Analysis: Deadly attack in Bangkok signals a break in the uneasy calm of military junta’s tight grip on Thailand

explosion at a religious shrine that killed at least 20 in a bustling Bangkok tourist district Monday shattered an uneasy calm that had settled over much of the country since a military takeover last year. No one has yet claimed responsibility, and the government has remained mum on suspects — but a recent history of complex political divisions as well as a small-scale separatist insurgency that occasionally spills over into limited violence in the country’s far south could provide clues into possible motives behind the attack.

"We still don't know for sure who did this and why," Deputy Prime Minister Prawit Wongsuwon told reporters late Monday. "We are not sure if it is politically motivated, but they aim to harm our economy, and we will hunt them down."

Police said a bomb caused the blast at the Erawan Shrine, which features Hindu imagery but is extremely popular among Thailand’s Buddhists, who account for the majority of the country’s population. The site, in the heart of the capital’s high-end shopping district, is considered spiritually powerful and draws massive numbers of tourists from East Asia.

The attack came against a backdrop of furious political discord in Thailand, which is divided by a decade-old political rivalry between the country’s military establishment and the powerful Shinawatra family.

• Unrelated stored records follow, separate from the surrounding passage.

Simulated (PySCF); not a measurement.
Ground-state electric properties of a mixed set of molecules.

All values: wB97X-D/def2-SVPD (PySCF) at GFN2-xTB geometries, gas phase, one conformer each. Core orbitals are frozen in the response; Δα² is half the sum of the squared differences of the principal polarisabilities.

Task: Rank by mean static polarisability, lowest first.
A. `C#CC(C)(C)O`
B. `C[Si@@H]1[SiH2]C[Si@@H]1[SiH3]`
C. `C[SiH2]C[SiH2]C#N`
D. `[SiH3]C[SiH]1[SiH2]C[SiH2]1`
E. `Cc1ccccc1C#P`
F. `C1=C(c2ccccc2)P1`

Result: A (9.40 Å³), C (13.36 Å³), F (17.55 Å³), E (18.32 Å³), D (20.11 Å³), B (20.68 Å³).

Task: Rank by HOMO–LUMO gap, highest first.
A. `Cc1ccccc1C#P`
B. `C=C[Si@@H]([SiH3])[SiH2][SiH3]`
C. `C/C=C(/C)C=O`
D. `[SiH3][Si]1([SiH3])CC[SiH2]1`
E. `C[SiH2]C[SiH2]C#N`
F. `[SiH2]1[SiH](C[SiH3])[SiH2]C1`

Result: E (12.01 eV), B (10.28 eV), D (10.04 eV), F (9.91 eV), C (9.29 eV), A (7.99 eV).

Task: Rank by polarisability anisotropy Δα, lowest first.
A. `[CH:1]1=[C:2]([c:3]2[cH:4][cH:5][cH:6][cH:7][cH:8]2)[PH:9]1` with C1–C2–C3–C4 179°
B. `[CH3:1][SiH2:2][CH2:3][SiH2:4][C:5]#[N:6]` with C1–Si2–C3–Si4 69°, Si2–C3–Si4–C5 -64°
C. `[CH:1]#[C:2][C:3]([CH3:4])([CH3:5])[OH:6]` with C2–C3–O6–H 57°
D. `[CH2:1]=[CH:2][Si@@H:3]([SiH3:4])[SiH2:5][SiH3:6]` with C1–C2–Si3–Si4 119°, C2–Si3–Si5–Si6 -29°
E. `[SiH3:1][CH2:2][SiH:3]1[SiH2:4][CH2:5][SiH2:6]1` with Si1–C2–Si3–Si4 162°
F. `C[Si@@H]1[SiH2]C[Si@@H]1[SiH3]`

That conflict has been the proximate cause of two recent military coups. One overthrew and exiled Prime Minister Thaksin Shinawatra in 2006, and another in May 2014 ended the premiership of his sister, Yingluck Shinawatra.

Since the May coup, the military government has severely restricted public protest, saying it wants to maintain stability. But stability has been fleeting in the past few years amid periodic mass protests between so-called red shirts — mostly rural and poor northern Thais who support the Shinawatras’ populist political programs — and their largely middle- and upper-class Bangkok-based opponents, who are called yellow shirts and are widely viewed as elites linked to the country’s powerful military, bureaucracy and royalists.

The military government’s National Council for Peace and Order party, headed by Prime Minster Prayuth Chan-ocha, draws largely from such elites and stridently opposes the agenda pursued by the Shinawatras.

Clashes between pro- and anti-Shinawatra demonstrators have claimed scores of lives, including about 30 killed in the six months leading up to last year’s coup.

Such tensions have been widely blamed, although usually inconclusively, for other bomb attacks in the sprawling Thai capital. Monday’s was the first deadly attack of its kind in the city this year.

Twin pipe bombs at a luxury shopping mall in February caused little damage, and a grenade lobbed at Bangkok’s Criminal Court in March caused seven injuries. Government and anti-government forces blamed each other for the attacks.

In the deadliest previous such attack in Bangkok, a series of bombs killed three people and wounded scores more on New Year’s Eve in 2006 — three months after the coup that unseated Thaksin — in yet another unsolved case.

“Stability has improved since the military took over, at least on the surface,” said Ambika Ahuja, a Thailand expert at the Eurasia Group, a political risk consultancy. “But while the clampdown on dissent from anti-military activists has been broadly successful, there is no consensus on how to move the country forward, even among those currently in power.”

That lack of consensus leaves room for the Shinawatras, who are severely constrained domestically but have retained a sizable following in the country.

Perhaps more important, Monday’s attack is a sign of instability, which could worsen simmering factionalism in the military between moderate and hawkish camps. A military reshuffle is planned for October, and analysts say those divisions could lead to violence.

The country has been troubled for more than 10 years by an insurgency in its far south near the Thailand-Malaysia border, where ethnic Malay Muslim rebels have been conducting a low-grade guerrilla campaign. The conflict is rooted in grievances that date back decades and in a rejection of Thai rule and the presence of majority Thai Buddhists in the largely Malay region.

According to Deep South Watch, a website that monitors violence in southern Thailand, several thousand people have been killed since the insurgency began in earnest in 2001. Most of that violence has been confined to small areas in the border region, far from the capital, and there is no indication that the southern insurgency is linked to Monday’s attacks.

But analysts believe the threat of violence from that conflict, though apparently on the decline, could still affect other parts of the country. “The south Thailand insurgency has grown less lethal over the past year, but there are worrying indications militants may have expanded operations beyond the traditional conflict zone of the four southernmost provinces,” according to a report (PDF) by the International Crisis Group last month.

“This is one of the biggest attacks outside of the deep south in Thailand since the military government took over, so the ability of the government to respond and find the perpetrators will be crucial to the stability and legitimacy of the government,” said Aim Sinpeng, a Southeast Asia political expert and an assistant professor at the University of Sydney. “When the military coup happened, it was to restore order and stability, so if the regime cannot do this for Bangkok residents, the stability of the government would be in question.”

Regardless of who was behind Monday’s attack, Thailand’s deep divisions are unlikely to be bridged anytime soon. “The army as an institution may believe stability is its top priority,” said Ahuja. “But how to achieve that stability in the long term cannot be agreed upon among those who currently hold power.”